Police Chief Rick Tanksley effectively wrote our editorial this week. In touting a 12-percent drop in Oak Park crime statistics in 2010, Tanksley said the perception of crime in the village remains problematic. He’s right. Oak Parkers do not feel as safe, as well protected as the crime stats suggest we are.
The chief went on to make an essential point: Every crime has a victim and if you are a victim — even of a bicycle theft or a ladder pilfered from a garage — then lowered crime rates aren’t much comfort. “Statistics are valuable as a resource management tool, but they are just numbers to most people. … And whether the overall rate is up or down doesn’t mean a lot to a victim of a crime,” said Tanksley.
He’s right again. If you are a victim, you feel violated in a palpable way. You stare at the pry marks on the garage door. You think about the birthday gift of a new bike that has just vanished from your kid’s life. It feels bad, frustrating and scary.
In the old days, all of five years ago, you might tell a neighbor that your garage was broken into, and possibly only if they asked why the police car was in front of your house. Today you’ll probably send an e-mail to the block party list as a neighborly heads up. Then you might add church friends or fellow local volunteers to your e-mail.

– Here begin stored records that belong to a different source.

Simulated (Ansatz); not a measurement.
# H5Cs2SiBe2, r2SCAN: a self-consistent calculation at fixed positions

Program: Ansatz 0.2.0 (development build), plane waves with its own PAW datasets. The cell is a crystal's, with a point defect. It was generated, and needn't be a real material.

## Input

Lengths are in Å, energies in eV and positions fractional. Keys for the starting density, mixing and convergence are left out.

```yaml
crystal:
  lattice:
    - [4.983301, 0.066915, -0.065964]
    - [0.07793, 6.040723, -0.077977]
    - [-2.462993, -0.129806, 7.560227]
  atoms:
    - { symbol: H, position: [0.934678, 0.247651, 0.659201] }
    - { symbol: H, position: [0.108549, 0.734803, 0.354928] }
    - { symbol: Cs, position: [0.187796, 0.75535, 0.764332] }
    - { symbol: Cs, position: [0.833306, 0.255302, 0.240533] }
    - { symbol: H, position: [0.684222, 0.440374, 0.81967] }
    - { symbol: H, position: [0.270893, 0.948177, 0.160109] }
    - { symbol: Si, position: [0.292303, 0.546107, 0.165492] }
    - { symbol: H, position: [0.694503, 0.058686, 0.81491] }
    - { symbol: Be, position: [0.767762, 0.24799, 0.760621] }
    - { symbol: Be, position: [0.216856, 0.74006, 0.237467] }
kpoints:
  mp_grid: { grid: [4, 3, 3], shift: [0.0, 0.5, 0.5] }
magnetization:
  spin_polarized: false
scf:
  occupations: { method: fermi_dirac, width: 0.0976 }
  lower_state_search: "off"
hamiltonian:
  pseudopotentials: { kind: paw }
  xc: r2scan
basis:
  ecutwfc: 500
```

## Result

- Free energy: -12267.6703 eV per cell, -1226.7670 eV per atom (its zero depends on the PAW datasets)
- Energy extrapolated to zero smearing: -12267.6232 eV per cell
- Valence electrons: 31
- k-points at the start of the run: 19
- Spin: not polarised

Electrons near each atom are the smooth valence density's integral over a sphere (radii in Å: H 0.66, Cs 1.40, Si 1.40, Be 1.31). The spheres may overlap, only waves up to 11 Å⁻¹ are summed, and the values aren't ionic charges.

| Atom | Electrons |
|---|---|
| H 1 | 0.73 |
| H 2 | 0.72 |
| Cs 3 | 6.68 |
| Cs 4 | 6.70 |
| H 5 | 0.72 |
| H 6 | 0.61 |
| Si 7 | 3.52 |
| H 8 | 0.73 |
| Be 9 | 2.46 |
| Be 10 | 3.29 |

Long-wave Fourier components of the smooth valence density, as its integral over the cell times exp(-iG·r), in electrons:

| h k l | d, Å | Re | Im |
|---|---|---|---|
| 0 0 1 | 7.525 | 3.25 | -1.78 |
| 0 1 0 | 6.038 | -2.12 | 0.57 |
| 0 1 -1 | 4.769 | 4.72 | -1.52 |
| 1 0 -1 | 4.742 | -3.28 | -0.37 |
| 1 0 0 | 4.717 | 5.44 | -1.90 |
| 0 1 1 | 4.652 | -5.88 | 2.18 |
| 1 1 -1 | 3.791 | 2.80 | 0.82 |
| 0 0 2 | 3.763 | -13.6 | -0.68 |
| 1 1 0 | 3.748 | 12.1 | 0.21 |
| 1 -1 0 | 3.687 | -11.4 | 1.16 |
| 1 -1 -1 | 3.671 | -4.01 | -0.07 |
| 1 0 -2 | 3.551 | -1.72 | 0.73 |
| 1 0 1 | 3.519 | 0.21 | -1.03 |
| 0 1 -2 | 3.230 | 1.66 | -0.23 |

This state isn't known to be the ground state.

If the crime was a bit more serious, a bit more confrontational — a robbery in the Jewel parking lot, the back door of an apartment pushed in — then it is likely to get picked up by a surprisingly expanded and speed-focused local media. Two local newspapers, multiple websites and a desire for fresh news that drives traffic. Surprise! Crime news is always available, it is easy and cheap to gather up and nothing increases sought-after page views like a crime story.
Wednesday Journal and our Oak Park.com/RiverForest.com websites are an active part of this crime news mix. We’re not apologizing for it. But it is a topic we are thinking through. Two decades back, at a time when crime was a lot more rampant in Oak Park, this newspaper did not even run a weekly crime blotter. Perhaps it was our social-engineering impulses, and we’re not proud of them, but we felt that reporting every minor crime would skew perceptions of crime. Yes, we reported actively on serious crime but it wasn’t a weekly representative sample like we run now.
Today, transparency is rightly touted. Only if everyone in the village is aware of crime, eyes open, looking at the fellow who doesn’t “belong” in your alley, calling the cops, buying into community-policing policies, can crime stats be brought as low as they are today. The swap, though, is this focus on crime, often garden variety, and this nagging perception that our safety is compromised.
So here’s the goal: Citizens and police need to stay vigilant. Working together, we can keep crime low. But take some pride in what has actively been accomplished. Crime is down notably in recent years, and dramatically over the past two decades. Enjoy it.